Tracking dataset versions [Technical Preview]

Cloudera Data Visualization supports dataset versioning, an important feature for tracking changes and ensuring the integrity of your datasets over time.

Dataset versioning allows you to manage multiple versions of your datasets, which is particularly useful when dealing with frequent updates or iterative changes. Every time a dataset is modified, a new version is automatically created, allowing you to track the evolution of your data structure and content over time. If an error is introduced or an earlier version is preferred, dataset versioning allows you to revert to a previous version. This feature also supports a collaborative environment by ensuring that changes made by different team members are versioned, and previous states can be restored if necessary.

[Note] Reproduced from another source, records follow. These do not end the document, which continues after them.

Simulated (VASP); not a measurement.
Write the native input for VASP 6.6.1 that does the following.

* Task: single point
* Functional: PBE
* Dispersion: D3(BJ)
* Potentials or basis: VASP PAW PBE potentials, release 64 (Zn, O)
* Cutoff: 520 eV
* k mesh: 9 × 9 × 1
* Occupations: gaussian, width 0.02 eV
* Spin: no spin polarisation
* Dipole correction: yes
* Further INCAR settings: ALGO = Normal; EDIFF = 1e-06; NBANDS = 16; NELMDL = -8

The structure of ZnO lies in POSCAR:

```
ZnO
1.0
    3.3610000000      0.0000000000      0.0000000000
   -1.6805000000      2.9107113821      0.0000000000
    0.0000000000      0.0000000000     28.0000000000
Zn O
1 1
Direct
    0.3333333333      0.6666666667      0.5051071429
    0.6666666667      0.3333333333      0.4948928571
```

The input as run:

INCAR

To use this feature, you must first enable dataset version control in the site settings. For instructions on how to enable and configure dataset version control, see Managing version control site settings.

  1. On the main navigation bar, click DATA.
    The Data view opens, displaying the Datasets tab.
  2. Find the dataset that you want to review, by scrolling through the list or using the search function.
  3. Click the dataset name to open its details.
    The dataset side navigation pane opens for the selected dataset, displaying the Dataset Detail page.
  4. Click Version Control in the side navigation to view version history.

    The Version Control page shows the details of the current dataset version along with any previous versions, if available.

    Current version: The active version of the dataset, which can either be the most recent saved version after modifications or a previous version that has been reinstated as the active version. This version reflects the dataset's state, including any changes or configurations applied up to the point of its selection. The first version of a dataset is always the active or current version, and it remains the current version, even if unnamed, until it is replaced by a new version.

    Previous versions: Each dataset modification (for example editing a dataset field, the data model or the time model, or adding new segments) triggers the creation of a new version of the dataset. A snapshot of the dataset’s state prior to the change is saved as a previous version, and the new modification becomes the current version.

    Named and unnamed versions: By default, new dataset versions are assigned a timestamp as their name and are considered unnamed versions. To retain any version, you must assign it a name. Unnamed versions are deleted based on the settings configured in the version control site settings. You can rename a dataset version by clicking the edit icon next to its name.

  5. Optional: To change the current dataset version, identify the version on the Version Control page that you want to reinstate as the current version and click Change Version.
    The chosen version will now become the active version, replacing the previous current version.